Washington Capitals center Nicklas Backstrom (19), of Sweden,

Washington Capitals center Nicklas Backstrom (19), of Sweden, tries to get the puck past New York Rangers goalie Henrik Lundqvist (30). (May 5, 2012) Credit: AP

GREENBURGH, N.Y. -- Is it any wonder the Rangers are facing another best-of-three playoff series starting Monday night? The offense has been in a deep blue funk.

Of the teams remaining in the playoffs, the Rangers have scored the fewest goals per game, 2.07, and in the last seven games (including the three-overtime victory over the Capitals), they have 14 goals.

The Rangers have won four of those games because Henrik Lundqvist has allowed only 12 goals, with a 1.53 goals-against average and .939 save percentage.

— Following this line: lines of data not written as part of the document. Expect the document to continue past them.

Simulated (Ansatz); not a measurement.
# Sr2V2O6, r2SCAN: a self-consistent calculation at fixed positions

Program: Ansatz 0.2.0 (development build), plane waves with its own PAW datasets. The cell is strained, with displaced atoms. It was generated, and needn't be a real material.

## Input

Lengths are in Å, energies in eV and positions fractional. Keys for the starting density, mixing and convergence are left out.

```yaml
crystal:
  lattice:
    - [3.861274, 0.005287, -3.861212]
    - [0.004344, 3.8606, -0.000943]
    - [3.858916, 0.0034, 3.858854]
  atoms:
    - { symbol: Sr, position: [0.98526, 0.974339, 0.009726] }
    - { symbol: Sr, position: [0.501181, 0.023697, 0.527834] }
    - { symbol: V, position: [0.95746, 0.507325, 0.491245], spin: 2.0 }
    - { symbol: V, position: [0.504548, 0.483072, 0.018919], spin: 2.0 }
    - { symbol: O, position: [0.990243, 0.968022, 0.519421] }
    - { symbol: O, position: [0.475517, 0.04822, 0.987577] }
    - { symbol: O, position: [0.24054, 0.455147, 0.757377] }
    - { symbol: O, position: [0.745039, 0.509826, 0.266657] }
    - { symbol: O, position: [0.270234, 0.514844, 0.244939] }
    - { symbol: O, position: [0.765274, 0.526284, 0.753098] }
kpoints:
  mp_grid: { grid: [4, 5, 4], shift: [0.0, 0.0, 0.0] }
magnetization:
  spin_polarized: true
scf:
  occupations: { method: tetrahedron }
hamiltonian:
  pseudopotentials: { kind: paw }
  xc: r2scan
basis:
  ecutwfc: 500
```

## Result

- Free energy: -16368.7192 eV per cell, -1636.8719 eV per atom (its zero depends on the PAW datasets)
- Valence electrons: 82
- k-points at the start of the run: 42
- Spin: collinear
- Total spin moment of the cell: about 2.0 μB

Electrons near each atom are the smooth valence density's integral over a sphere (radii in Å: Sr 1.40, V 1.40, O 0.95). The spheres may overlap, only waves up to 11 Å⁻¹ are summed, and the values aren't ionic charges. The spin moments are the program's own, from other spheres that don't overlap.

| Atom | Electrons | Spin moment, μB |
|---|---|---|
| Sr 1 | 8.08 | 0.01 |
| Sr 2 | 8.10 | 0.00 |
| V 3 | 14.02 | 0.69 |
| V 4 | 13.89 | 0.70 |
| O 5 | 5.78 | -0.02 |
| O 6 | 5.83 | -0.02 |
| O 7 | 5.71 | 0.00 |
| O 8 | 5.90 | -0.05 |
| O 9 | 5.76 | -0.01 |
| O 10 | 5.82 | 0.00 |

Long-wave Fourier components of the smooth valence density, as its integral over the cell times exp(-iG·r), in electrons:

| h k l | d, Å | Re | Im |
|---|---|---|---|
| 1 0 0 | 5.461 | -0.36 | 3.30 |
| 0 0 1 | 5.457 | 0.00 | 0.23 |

Creating more offense is critical if the Rangers are to advance to the Eastern Conference finals, especially after managing only 20 shots on Braden Holtby in Game 4, a 3-2 loss in Washington on Saturday.

"There's a lot of different things you can do. It depends on what's in front of you," coach John Tortorella said Sunday. "We had the puck a lot, but as far as quality scoring chances, I didn't think we developed enough. We've got to figure out a way to get more pucks in the blue, I thought that was probably the weakest part of our game, not finishing up plays."

The issue isn't limited to one game, however. After scoring four goals in Game 1 against the Ottawa Senators, the Rangers have scored two or fewer in eight of the other 10 games.

"That series was more a hatred toward each other with some of the hits that were happening, things like that," captain Ryan Callahan said. "This series has its own character, the way the teams are defending and how hard it is to create chances and how close the games have been. It's similar, but two different styles, I guess."

The seventh-seeded Capitals are willing to block shots, get in shooting lanes and backcheck, in the style of the top-seeded Rangers.

"Everybody's backchecking. It's clogged up," said Marian Gaborik, whose point streak is at four games, with goals in the last two. "We have to get bodies in front and drive the net. That's how Artie [Anisimov] scored."

Michael Del Zotto echoed that sentiment. "You're not going to get a lot of pretty plays . . . There's not going to be tic-tac-toe plays," he said. "Dirty goals are what's going to win us games."

The Rangers did not solve Holtby in two power-play opportunities in Game 4 and are 7-for-45 (15.6 percent) in 11 playoff games. Several Rangers said the 22-year-old netminder needs to be tested.

"If we looked and had 25 chances and 40 shots a night, maybe you start getting frustrated, but I don't think we've done that," Brad Richards said. "I don't think he's had to stand on his head too often."

History isn't on the Rangers' side in Game 5s; they are 23-32.

In the last series, the Rangers lost to the Senators in Game 5 at Madison Square Garden, 2-0, as Craig Anderson stopped 41 shots to make Jason Spezza's first-period goal stand up, but won the next two games to advance. The Sens were the eighth seed.

"At this point, you throw the seeding out," Brian Boyle said. "We have home ice. That's all the seeding dictates."

"We have to win it," Callahan said of Game 5. "It's a big game, especially coming back home. We have to make sure we concentrate on our start, take the crowd's energy and make sure that our first 10 minutes are there."

The opportunity to cash in begins tonight.